Posted on October 16, 2005 by Subhas Chandra Pattanayak
Subhas Chandra Pattanayak
Freedom
from bureaucratic machiavellianism was the sole purpose behind enactment of the
Right to Information Act, 2005. But Orissa Government has made it a farce by
recommending only two persons to form the first Information Commission of the
State in which the corrupt bureaucracy shall see its rampart well protected.
A
committee constituted under Sub-Section 3 of Section 15 of the Act, comprising
Chief Minister Naveen Patnaik, Leader of Opposition J.B.Pattanaik and Damodar
Raut, a member of the Cabinet nominated by the Chief Minister, has recommended
the names of D.N.Padhi and Radhamohan for the post of Chief Information
Commissioner (CIC) and Information Commissioner (IC) respectively. Padhi is
currently working as the Union Power Secretary when Radhamohan has retired from
Orissa Education Service. When the former has spent almost entire span of his
career in Orissa administration, the later, whose recruitment was meant for
teaching economics in Colleges, has spent almost all the years of his career
not in any College, but in the State Secretariat as a scientist!
If
these two fellows did not commit any corruption during their tenure in Orissa
then it must be assumed that there is no corruption in Orissa.
But
everybody knows Orissa administration is full of corruption. And, the
bureaucrats know where and when who of them committed or commits what sort of
corruption.
Corruption
is a vicious game played by bureaucrats under the canopy of their mutual
cooperation. So there must be many people in Orissa bureaucracy, starting from
clerks to Secretaries, who must be knowing what were the corruptions committed
by Padhi and Radhamohan during their long tenure in Orissa. How these fellows
constituting the only two-member-Commission can come up against the same
persons who must know their questionable conducts, if any, in course of their
career, is a question to which no answer is known to anybody.
A
suspicion is still nagging in the minds of many that Padhi, had he not been a
senior IAS officer, could not have been free from the blemish that had soiled
his cloths in the matter of official purchases following the 1999 killer
cyclone. If somebody now invokes the Act to dig out what really had happened
and if the concerned Office refuses him access, what would be inferred?

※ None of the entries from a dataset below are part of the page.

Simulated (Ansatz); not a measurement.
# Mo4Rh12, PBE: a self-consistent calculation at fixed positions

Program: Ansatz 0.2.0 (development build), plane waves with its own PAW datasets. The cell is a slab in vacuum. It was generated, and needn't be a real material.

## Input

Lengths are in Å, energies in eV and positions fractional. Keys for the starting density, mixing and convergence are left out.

Similarly, when some one will want to know if using his Secretariat position,
Radhamohan had provided benefits to the NGO called Sambhav with which he is
associated, what would be its impact?
Therefore, a lot of precaution
should have been taken in selecting the CIC or IC. I do not know if the
selection flew from free choice or from a guided choice. But there is reason to
apprehend that information blockers against whom the Act has stringent
provisions may bargain for leniency through blackmail, if these two persons are
appointed.
This
apprehension would never have arisen had the legislative intention behind the
Act been properly understood before the selection. Meant to grant access to the
citizens to information under the control of public authorities, in order to
promote transparency and accountability in the working of every public
authority the Act was from the beginning considered to be an instrument
against bureaucracy. Hence bureaucracy as a whole had heightened its lobby
against the Act and politicians who benefit from collaboration with bureaucracy
were opposing it. Many concerns and questions were raised during discussion on
the Bill in the Parliament.
Putting
forth the legislative intention, the Prime Minister had to call upon the civil
servants to see the Bill in a positive spirit; not as a draconian law for
paralysing Government, but as an instrument for improving Government-citizen
interface resulting in a friendly, caring and effective Government functioning for
the good of our people.
So
saying, the P.M. had further said, “I appeal all civil servants to see this
Bill in the right spirit and hope they will only be spurred towards better
performance”. The Prime Minister’s emphasis on the very words “civil Servants”
eventually proceeded to specification when he stressed that “the passage of
this Bill will see the dawn of a new era in our processes of governance, an era
of performance and efficiency, an era which will ensure that benefits of growth
flow to all sections of our people, an era which will eliminate the scourge of
corruption, an era which will bring the common man’s concern to the heart of
all processes of governance, an era which will truly fulfil the hopes of the
founding fathers of our Republic”. (Lok Sabha debates, 11 May 2005)
Hence
it is clear that the right to information given by the Act to the citizens of
India is meant for curbing corruption in bureaucracy.
It is
therefore shocking that in Orissa an incumbent bureaucrat, whose integrity in
public perception is still shrouded by nagging suspicions and a retired
economic teacher who deceived the State for many years donning the attire of a
’scientist’, have been chosen as the Chief Commissioner and Commissioner of the
State’s first Information Commission. What a mockery!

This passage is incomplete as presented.